Maybe it only seems like it’s coming apart at the seams.
No, it’s coming apart at the seams.
So why write tall tales?
Why do anything, but especially why write tall tales when the world, etc.?
Because this one particular tall tale I’m writing might be the one which saves the world, or at least makes a stitch that starts undoing the coming apart in one little shadow in one little corner of one little seam, or slows it, or distracts it, or makes it blink, or makes it think twice.
Because, as Flannery said, I’m good at it.
Because it’s fun.
Because somebody asked why.
Because it keeps me from coming apart at the seams.
Because it might keep somebody else from coming apart at the seams, if only for the length of the story or a sentence or an image or two words put together in an subtly outrageous way.
Because there might be an image or a line or a stitch of dialogue that will make somebody laugh or be glad they’re alive or look up and see differently or tell somebody they love them.
Because everybody dies.
Because ghosts may be at my shoulder waiting for the next chapter.
Because I woke up today.
Because if I don’t, my soul barks at every passer-by.
Because I’m depicting in the story in some way the world’s coming apart at the seams and an option or two taken by a character or two which fosters sanity and hope and which might be contagious through the words and might lead to somebody going out of the house and into that strange world for the first time in a week or a month, because they don’t feel so all alone for a moment.
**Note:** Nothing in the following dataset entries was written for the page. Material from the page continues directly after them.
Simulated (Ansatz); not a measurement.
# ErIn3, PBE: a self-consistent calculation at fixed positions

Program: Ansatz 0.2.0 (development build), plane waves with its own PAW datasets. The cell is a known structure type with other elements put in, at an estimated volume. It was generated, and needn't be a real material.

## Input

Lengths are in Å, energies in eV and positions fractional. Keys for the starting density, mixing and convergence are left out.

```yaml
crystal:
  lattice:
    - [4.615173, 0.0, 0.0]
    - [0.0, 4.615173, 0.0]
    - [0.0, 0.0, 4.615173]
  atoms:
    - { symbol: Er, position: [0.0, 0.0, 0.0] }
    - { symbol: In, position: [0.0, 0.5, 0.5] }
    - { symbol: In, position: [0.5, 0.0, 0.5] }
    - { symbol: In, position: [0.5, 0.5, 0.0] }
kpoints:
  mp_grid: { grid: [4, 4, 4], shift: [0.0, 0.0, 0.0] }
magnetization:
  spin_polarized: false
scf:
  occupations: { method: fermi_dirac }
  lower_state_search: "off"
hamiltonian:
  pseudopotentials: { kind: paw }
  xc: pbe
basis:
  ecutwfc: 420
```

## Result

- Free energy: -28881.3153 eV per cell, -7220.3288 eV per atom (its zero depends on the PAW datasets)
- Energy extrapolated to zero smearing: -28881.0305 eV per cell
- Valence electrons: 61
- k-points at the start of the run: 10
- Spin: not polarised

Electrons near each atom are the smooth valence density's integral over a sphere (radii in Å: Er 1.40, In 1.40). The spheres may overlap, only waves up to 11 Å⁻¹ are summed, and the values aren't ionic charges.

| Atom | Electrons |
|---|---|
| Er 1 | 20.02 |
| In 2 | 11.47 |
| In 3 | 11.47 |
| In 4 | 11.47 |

Because I have nothing better to do.
Because it feels good.
Because I want to.
Because I don’t want to.
Because I can’t.
Because it’s all I can do.
Because somebody said that writing tall tales when the world is coming apart at the seams is a pointless farce.
Because God nudged me by giving me the talent to.
Because all the tall-tale tellers who I ever read and loved did.
Because somebody said they enjoyed one I told once.
Because I’m better at it than praying.
Because it might delay the final coming apart long enough to allow somebody to act, or to reconsider acting, or to have an absurd thought of hope for hope’s sake.
Because it’s not there.
Because it’s meditation.
Because I wonder what’s going to happen.
Because I imagine it will help somebody or something somehow in some small good real human way, or animal.
Because there are animals.
Because when I’m doing it I can use everything I have.
Because it’s the only real true thing in the world.
Because, as Bob Dylan says, All the truth in the world adds up to one big lie.
Because it is both lighting a candle and cursing the darkness.
Because it may lead to somebody else who is losing their faith to go ahead and continue writing that tall tale of their own, right now.
Because I can’t help it.
Because it’s too late to stop now.
Because I’m borrowing the oxygen.
Because the words are there tapping their foot, trying to keep from smiling.
Because the characters are raring to go.
Because I already made a cup of coffee.
Because the cursor is cursoring.
Because when I do death forgets.
Because my fan is clambering up the gate.
Because my foe is waiting for me not to.
Because eternity leans toward me and whispers gossip about my protagonist.
Because it relaxes me, and, as Thomas Merton says, Sooner or later, you got to relax.
Because my cat is twitching in his sleep.
Because my children are lost.
Because the war will never end.
Because, as Virginia Woolf says, A thousand stars were flashing across the blue wastes of the sky.
Because the end of time is sunbathing on the beach.
Because I love sentences, and paragraphs, and endings, and beginnings, and . . . phrases.
Because I’m human.
Because he wants us to call him Ishmael.
Because a fly flew in the window and out again.
Because I’m doomed.
Because the garden is watered.
Because I’m eternal.
Because you’re reading this.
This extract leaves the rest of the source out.